PG: The federal government’s efforts that were started under President Obama to limit our greenhouse gasses on a more global scale – the Clean Power Plan, the car emissions standards, things like that – clearly can have an impact. But again, the business community has seen the light in a very substantial way, in many different industries. … That’s what the public wants. They want cleaner cars, they want cars that go further on a gallon of gas, and preferably not on gas at all in the future. Wind turbines, solar panels, if we’re not going to be producing these things, or part of a global agreement to produce them or buy them, we’re going to lose out as China is poised to move into these areas in a big way – and I think will be followed by the European economies, and even India in the not too distant future is going to take a very much active role in meeting the world’s needs for these cleaner energy alternatives that we are not going to be at the forefront of producing.

C&S: You helped organize the first Earth Day in New York in 1970. What has been the trajectory of the environmental movement since then, and where does this latest development fit in that context?

PG: The trendline has been very strongly up since 1970. The waters are cleaner, the air is cleaner, there’s a much greater sensitivity to land use planning and dealing with issues of past environmental degradation of properties. On a whole host of areas, the trend has been solidly up. There have been little blips here and there: Republican presidents, Democratic administrations have been pretty much on board on improving car efficiencies, trying to reduce greenhouse gasses.

C&S: What has the state comptroller’s office been doing on this front?
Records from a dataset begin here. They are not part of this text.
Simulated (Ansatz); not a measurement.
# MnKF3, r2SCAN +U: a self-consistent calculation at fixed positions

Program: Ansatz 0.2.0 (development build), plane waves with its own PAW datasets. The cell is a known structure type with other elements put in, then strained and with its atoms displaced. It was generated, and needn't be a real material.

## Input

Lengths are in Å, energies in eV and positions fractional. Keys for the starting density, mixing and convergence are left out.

PG: Our shareholder initiatives have been successful, with this big victory we had Wednesday with Exxon Mobil. We have got billions of dollars dedicated to investment in clean energy intiatives. Finding those is not so easy. There’s a lot of people, a lot of cash chasing these things from other pension funds and other economies. We have a low-carbon index that we’re very proud of, a $2 billion commitment that the comptroller announced in Paris, where we’ve taken stocks from our public equity portfolio whose products and business practices produce less greenhouse gasses. It’s a tailored index of a thousand companies … in which greenhouse gases are 70 percent below our normal benchmark.